How To Decide Which Materials for Sheds & Summerhouses

When buying a garden shed, workshop or summerhouse you will find there are a range of different materials being used. It's important to understand the differences and which type of material will be best for you.

How To Choose Which Cladding is Best

Wooden and timber tends to be the most popular choice of material for garden buildings and it's easy to understand why. Being set in a natural environment wood sits there naturally - as if it was meant to be. Timber tends to be 'less in your face' (unless you buy one of those cheap sheds with their garish red treatment) and can be quite attractive to look at with its random patterns on the wood. Metal or steel is quite a popular choice for some people although the appearance can look a little harsh. Concrete sheds are available as well, and although some look quite presentable, they often seen as utilitarian. Plastic sheds are also popular and can do a very good job for you.

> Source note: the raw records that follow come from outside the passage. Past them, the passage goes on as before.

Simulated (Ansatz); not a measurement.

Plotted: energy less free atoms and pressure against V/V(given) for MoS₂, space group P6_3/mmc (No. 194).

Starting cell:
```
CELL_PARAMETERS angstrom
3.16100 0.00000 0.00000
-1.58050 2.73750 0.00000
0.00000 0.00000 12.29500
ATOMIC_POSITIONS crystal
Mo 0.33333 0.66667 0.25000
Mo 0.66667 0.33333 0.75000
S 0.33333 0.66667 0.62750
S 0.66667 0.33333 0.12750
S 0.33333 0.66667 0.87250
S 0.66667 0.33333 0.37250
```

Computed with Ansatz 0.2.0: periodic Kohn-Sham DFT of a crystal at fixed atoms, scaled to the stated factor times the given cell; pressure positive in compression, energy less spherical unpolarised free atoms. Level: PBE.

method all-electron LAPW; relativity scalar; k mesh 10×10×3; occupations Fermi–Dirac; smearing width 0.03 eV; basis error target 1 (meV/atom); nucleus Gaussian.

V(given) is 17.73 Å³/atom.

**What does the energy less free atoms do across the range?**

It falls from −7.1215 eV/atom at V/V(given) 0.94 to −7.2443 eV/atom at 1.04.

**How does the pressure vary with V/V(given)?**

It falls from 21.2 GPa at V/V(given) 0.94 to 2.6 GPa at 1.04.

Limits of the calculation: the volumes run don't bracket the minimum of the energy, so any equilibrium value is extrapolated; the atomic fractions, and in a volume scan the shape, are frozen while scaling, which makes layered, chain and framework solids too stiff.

Which Type of Timber Cladding to use on Your Garden Shed

Timber cladding comes in a range of different finishes. Early garden shed were made in feather edge and simply overlapped. The name feather edge relates to the shape of the plank of wood. If you look end on you will see that the plank is thicker at the bottom and thinner at the bottom. Provided the planks are overlapped by at least ¾" then these can work fine and will do a great job. However you do need to steer clear of any feather edge boards which are less than ½" thick. You can also find some overlapping sheds using flat boards, again with a small overlap. Also avoid any with less then ¾" overlap because you will find these will quickly shrink allowing bad weather into your garden shed.

A popular option nowadays are shiplap boards. These are planks of wood which go through a planing machine to give them a smooth finish. On the outside there is a slight profile to the wood making it quite attractive. Traditionally shiplap only have a rebate for the top plank of wood to slip into but more modern companies, such as 1st Choice Leisure Buildings, added a tongue and groove to the boards meaning they slot in together making them extremely strong. Be wary of the old fashioned rebated shiplap as it's not as good as the T&G shiplap. True, it will do a job, but why settle for second best. Again be wary about the thickness and never accept anything less than 12mm (½") finished thickness.

Another option is Loglap cladding. Essentially it's the same as shiplap but this has a different profile on the outside of the plank. A curved outer face gives the impression of a log cabin (sort of). Having said that I have a loglap summerhouse in my garden which I find quite attractive. This timber tends to be thicker than shiplap as well. Beware of rebated loglap and always try to opt for a T&G (tongue and grooved) finish for the strongest finish.

Cedar cladding is another option and the main benefits is that the timber has a very straight and fine grain which gives it a very attractive finish. Most people associate cedar as being a hardwood, which is not, but it's one of the best types of timber for outdoor buildings. Having said that it's hard to justify the cost and by the addition of tanalised pressure treatment to the standard cladding you can get the benefits of long life, associated with cedar, at a much lower cost. You will find that all the timber garden sheds on this site have an option for tanalising.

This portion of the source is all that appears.